A flame graph is one of the most useful profiling visualizations. It shows the call stack on the x-axis (wider means more time) and stack depth on the y-axis. A wide bar at the top means that function is consuming significant time. A wide bar deep in the stack means something lower-level is the real culprit.
Profile in production or production-like conditions. Performance characteristics change under load. A query that runs in 5ms with 10 concurrent users might take 500ms with 1,000 concurrent users due to lock contention.
Connection Pooling
Opening a database connection is expensive. The TCP handshake, TLS negotiation (if encrypted), and authentication exchange can take 20 to 100 milliseconds. If every request opens a new connection and closes it when done, those milliseconds add up fast.

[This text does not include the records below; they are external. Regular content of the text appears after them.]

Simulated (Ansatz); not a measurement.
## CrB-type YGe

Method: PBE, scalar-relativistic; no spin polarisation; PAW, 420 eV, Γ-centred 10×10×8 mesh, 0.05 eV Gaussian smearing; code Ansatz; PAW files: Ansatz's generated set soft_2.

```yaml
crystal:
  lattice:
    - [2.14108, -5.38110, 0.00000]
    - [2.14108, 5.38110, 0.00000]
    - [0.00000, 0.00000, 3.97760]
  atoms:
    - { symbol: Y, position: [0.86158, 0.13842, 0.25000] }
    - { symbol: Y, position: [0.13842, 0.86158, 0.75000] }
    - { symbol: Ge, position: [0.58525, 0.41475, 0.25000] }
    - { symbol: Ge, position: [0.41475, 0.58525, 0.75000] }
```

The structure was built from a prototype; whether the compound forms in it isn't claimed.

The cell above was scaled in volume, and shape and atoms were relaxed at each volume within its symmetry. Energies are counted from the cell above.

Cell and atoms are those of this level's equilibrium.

Connection pooling maintains a set of pre-established connections that are reused across requests. A request borrows a connection from the pool, uses it, and returns it. No handshake, no negotiation. The connection is already open.
Documented case studies show average response time reductions from 150ms to 12ms after switching from on-demand connections to properly configured pools. Database CPU usage dropped from 80% to 15% in the same study because the server no longer spent most of its time establishing and tearing down connections.
Key pool configuration parameters: minimum and maximum pool size, connection timeout (how long to wait for a connection from the pool), idle timeout (how long unused connections stay alive), and max lifetime (to force recycling of stale connections). Tools like PgBouncer (PostgreSQL), ProxySQL (MySQL), and built-in pool implementations in ORMs (SQLAlchemy, HikariCP) handle this.
Async I/O
Synchronous I/O blocks a thread while waiting for a response. If your web server has 10 threads and each request makes a 200ms database call synchronously, you can handle at most 50 requests per second. The threads are not computing. They are waiting.
Asynchronous I/O releases the thread while waiting. The thread handles other requests until the I/O completes and the original request is resumed. The same 10 threads can now handle hundreds of concurrent requests because they are never idle.
In Python, this means using asyncio and async database drivers (asyncpg, aiomysql). In Java, it means reactive frameworks (Spring WebFlux, Project Reactor) or virtual threads (Java 21+). In Node.js, the event loop is async by default, but blocking the loop with synchronous operations (synchronous file reads, CPU-heavy computations) defeats the model.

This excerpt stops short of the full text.